I've always strived to make my code as efficient as possible, but I didn't realize how little I knew until my previous job. Back then I was an Xbox 360 engine programmer at a studio working crazy hours to get a game up on XBLA. I was thrown into the world of memory management, cache optimizations, rendering optimizations, and briefly touched on the land of threading.
In May 2006 I left that company to start working on Goo!, a game in which you control big globs of liquid and use those globs to envelop enemy goos. Players have total control over their goo, which means a ton of collision calculations and even more physics calculations.
My new job, once again, was an engine programmer, and I knew that to have real-time interactive liquid rendering on the screen at a speed that wouldn't give me FPS withdrawal, I would need to thread the collision and physics to the extreme.
(A small disclaimer: Goo! is my first attempt at multi-threaded programming. I've learned everything I know about threading reading MSDN help, a few random Intel documents, and various other resources on threads. I didn't have the fancy pants books or money to buy said books. So in this article I may miss a few official terms and concepts and I may be totally wrong about some things, but like all programming, it's all about results.)
Goo! began life on a Intel Pentium 4 processor 3.0 GHz with Hyper-Threading Technology. Goos are rendered by combining thousands of small blob particles on the screen to make up a height map, which is then passed through filters to make the goos look like liquid or mercury. That's how they are rendered now, but in the beginning they were hundreds of smiley faces.
Back then, Goo! rendered and calculated around 256 blobs on the screen. Blobs' collision calculations were culled based on velocity and position, but it was all pushed through the Intel Pentium 4 processor and needless to say the results weren't great.
With the game rendering at around 20 FPS I knew it was time to thread the collision detection. I broke down and purchased an Intel Pentium D 965 Extreme Edition processor. The dual 3.73 GHz cores would be more than enough to start building a new multi-threaded collision detection system. Like a five-year old back in 1986 with a brand new Optimus Prime, I was excited and anxious to get started on the new collision engine.

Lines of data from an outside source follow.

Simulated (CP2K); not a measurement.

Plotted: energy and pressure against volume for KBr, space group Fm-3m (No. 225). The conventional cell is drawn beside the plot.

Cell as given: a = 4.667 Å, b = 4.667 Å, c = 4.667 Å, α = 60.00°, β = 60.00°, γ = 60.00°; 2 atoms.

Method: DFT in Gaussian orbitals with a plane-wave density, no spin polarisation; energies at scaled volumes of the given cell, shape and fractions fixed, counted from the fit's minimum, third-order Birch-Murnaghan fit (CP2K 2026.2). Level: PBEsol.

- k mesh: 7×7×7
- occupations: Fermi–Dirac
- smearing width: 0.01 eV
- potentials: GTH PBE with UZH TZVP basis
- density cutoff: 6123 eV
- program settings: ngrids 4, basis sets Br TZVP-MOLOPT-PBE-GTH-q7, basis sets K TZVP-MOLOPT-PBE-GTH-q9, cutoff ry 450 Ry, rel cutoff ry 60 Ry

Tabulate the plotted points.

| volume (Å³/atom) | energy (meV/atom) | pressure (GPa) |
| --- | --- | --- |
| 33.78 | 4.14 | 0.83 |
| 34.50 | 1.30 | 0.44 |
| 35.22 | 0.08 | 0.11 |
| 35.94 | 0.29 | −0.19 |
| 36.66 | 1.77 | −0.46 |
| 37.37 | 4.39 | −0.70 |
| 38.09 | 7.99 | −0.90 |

So began my first attempt at threading. I adopted a philosophy inspired by Ron Popeil (of Ronco fame): "Set it and forget it." Logically data that isn't needed immediately is a perfect candidate for a threaded operation. Collision detection fell into this thinking very nicely because most of the time collision results will be the same for several frames before changing. Therefore, I reasoned, collision could run on a separate thread and be checked every frame to see if the routine had finished, copying over the results when finished, and using them in the current frame's physics calculations.
At the time, this seemed like a great idea. Not waiting for collision detections to finish every frame allowed the engine to move on and continue crunching physics and gameplay calculations with old data, while still maintaining a pretty high frame rate. At this point, Goo! was pushing through around 625 blobs rendering at about 60 FPS.
The threading model was simple: A collision thread was created when the game loaded, sleeping until it had something to work on. The main thread copied position and size data for every blob into a static array the thread could access and then continued on to physics calculations and rendering. The collision thread woke up, saw it had work to do, and proceeded with a very brute force method of figuring out who's touching who. It then saved this data into an array of indices that corresponded to every blob in the game.
Once finished, it posted a flag to the main thread. When the main thread saw that the collision thread had completed its calculations, it copied the newly calculated collision data over the old data, copied new position and size data, and once again sent it to the collision thread to calculate. At this time, each collision calculation took around 20 ms, which meant that collision data was updated just about every 1.5 frames.
With 625 blobs on the screen rendering at around 60 FPS, gameplay could now start development. This is where the first problems began to hit. The goos themselves didn't really feel like goos. When 625 blobs represent one goo it looks fine, but Goo! is a game where you battle against other goos so having more than one on the screen made the goos look a little chunky.
Chunky goos (unless you are talking about GooGoo Clusters) are no good. The solution: more blobs! I expanded the threading model by adding another collision thread and splitting up the work over the two threads. The main thread now broke the collision work up into two pieces, telling collision thread 1 to calculate the first half of the data, and collision thread 2 to calculate the second half. Once the two threads finished, they sent two flags and waited for the main thread to see that data, copy it over, and send more work. This method yielded some better results, allowing around 900 blobs to be rendered to the screen at 60 FPS.
With 900 blobs on the screen goos started looking like goos, and it was time to put the collision to rest for a while and focus on rendering. But as gameplay development progressed, various little unexplained bugs started to pop up: Memory would appear as if it were being accessed after being freed, blobs wouldn't change ownership properly, and the simulation would occasionally explode. Although these were gamebreaking bugs, they were so infrequent that I didn't bother with them until about seven months later after some core gameplay was flushed out.